Question about proposal generation
YanShuang17 opened this issue · 1 comments
Hello @PkuRainBow , thanks for opening source your excellent work !
I have a question about this code patch(line244) in deformable_transformer.py
:
...
topk = self.two_stage_num_proposals
topk_proposals = torch.topk(enc_outputs_class[..., 0], topk, dim=1)[1]
topk_coords_unact = torch.gather(
enc_outputs_coord_unact, 1, topk_proposals.unsqueeze(-1).repeat(1, 1, 4)
)
...
Tensor enc_outputs_class[..., 0]
(enc_outputs_class.shape = (batch_size, len_flattened_encoder_seq, 91)) represents the cls prediction of the first fg class ?
In my understanding, The purpose here is to get the topk fg proposals according to topk highest fg scores(including all fg classes).
So why not execute topk = torch.topk(enc_outputs_class.max(dim=-1)[0], topk, dim=1)[1]
?
Could you please give some explanation, thx !

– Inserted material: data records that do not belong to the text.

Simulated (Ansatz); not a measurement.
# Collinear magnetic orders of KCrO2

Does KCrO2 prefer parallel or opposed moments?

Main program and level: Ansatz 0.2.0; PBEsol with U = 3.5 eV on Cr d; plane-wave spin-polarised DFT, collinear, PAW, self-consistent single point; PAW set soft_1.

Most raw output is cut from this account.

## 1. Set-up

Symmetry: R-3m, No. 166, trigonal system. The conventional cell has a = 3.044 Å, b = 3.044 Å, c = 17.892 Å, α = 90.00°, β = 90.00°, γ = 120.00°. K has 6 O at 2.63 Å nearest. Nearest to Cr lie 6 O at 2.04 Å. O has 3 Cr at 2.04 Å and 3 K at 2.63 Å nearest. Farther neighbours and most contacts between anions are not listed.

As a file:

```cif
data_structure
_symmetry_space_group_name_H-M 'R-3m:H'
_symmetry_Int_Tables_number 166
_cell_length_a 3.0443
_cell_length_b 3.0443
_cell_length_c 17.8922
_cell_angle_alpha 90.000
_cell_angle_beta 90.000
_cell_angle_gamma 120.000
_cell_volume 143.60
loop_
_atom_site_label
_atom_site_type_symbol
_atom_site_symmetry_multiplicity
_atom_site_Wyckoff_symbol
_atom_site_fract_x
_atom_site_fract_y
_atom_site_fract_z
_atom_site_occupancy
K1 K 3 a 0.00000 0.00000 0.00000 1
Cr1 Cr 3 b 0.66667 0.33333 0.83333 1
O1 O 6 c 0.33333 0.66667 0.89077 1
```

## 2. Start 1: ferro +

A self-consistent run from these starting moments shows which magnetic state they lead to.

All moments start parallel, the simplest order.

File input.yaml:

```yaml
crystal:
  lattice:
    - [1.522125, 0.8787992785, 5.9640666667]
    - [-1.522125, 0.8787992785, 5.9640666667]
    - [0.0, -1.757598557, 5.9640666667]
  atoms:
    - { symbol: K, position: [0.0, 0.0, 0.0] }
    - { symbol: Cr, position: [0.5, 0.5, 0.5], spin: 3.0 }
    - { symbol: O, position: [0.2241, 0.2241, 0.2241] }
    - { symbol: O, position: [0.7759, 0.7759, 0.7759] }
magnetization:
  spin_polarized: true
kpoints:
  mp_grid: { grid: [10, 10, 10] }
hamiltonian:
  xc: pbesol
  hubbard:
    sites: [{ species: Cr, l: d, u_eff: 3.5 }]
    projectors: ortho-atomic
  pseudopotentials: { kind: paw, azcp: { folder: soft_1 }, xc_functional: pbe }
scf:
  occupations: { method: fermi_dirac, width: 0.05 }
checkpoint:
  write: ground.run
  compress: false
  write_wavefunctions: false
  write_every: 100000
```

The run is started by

@YanShuang17 This is in fact a tricky implementation of the original deformable-DETR, which converts the 91 classification task into a binary classification task.
Please check the ground-truth conversion at:
H-Deformable-DETR/models/deformable_detr.py
Lines 515 to 519 in 10af735
In other words, the encoder is supervised to perform foreground object detection indeed instead of the multi-category object detection performed by the following decoder layers.